Changing a database collation for new and existing objects in a few easy steps
Introduction
The other day a consultant from some company that is working for one of our clients approached me during the upgrade process of a software that I don't want to mention here and told me that they need a restore of the PRD database to the QA instance - and that they need the collation of the restored database changed to a case sensitive collation. There must have been some odd changes to the software from version X to version X+1 so that now they needed case sensitivity but: client is king. So I set down, did my research and found the following method to be applicable and I think also well understandable for beginners.
Now before I start...
... explaining the process of changing a DB's collation let's take a moment and think about what a collation is and what it does have an impact on. Let me mention at this point that this short paragraph does certainly not cover the topic of collation as a whole and in detail but the few most important aspects should be pointed out here. When we look at the standard collation that comes with SQL Server 2017 (SQL_Latin1_General_CP1_CI_AS) then the name of the collation already tells us quite a few things about it. But what is a collation in the first place?

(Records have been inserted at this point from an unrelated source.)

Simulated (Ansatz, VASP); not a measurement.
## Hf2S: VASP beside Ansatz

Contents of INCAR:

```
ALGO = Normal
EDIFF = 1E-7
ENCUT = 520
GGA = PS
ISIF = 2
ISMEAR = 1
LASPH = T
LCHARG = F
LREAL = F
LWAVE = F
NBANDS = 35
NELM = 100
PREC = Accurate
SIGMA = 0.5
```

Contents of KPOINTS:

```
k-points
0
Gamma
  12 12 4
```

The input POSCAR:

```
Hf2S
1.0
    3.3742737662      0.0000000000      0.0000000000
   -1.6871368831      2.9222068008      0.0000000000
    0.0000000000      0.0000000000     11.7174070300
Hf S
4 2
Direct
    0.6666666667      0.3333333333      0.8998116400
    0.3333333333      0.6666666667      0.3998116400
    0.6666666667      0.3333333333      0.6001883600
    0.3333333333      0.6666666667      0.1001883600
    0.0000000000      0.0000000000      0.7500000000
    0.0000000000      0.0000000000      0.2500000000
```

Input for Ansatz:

Collation refers to a set of rules that determine how data is sorted and compared. Character data is sorted using rules that define the correct character sequence, with options for specifying case-sensitivity, accent marks, kana character types and character width.
This quote from is the best (and first :) ) I found. It basically tells us that the collation determines the sequence of the characters which is especially important when it comes to localized special characters like the German Ä (should it come after the A? Or at the end of the alphabet after the Z?). The collation also determines whether the used character set is case sensitive (CS; vs. CI = case insensitive) whether it is accent sensitive (AS vs. AI; important for i.e. French) and whether it is Kana sensitive (KS vs. KI; that's like... like AS vs, AI only from Asia or so...) aso. The two main aspects due to my experience are sorting and case sensitivity.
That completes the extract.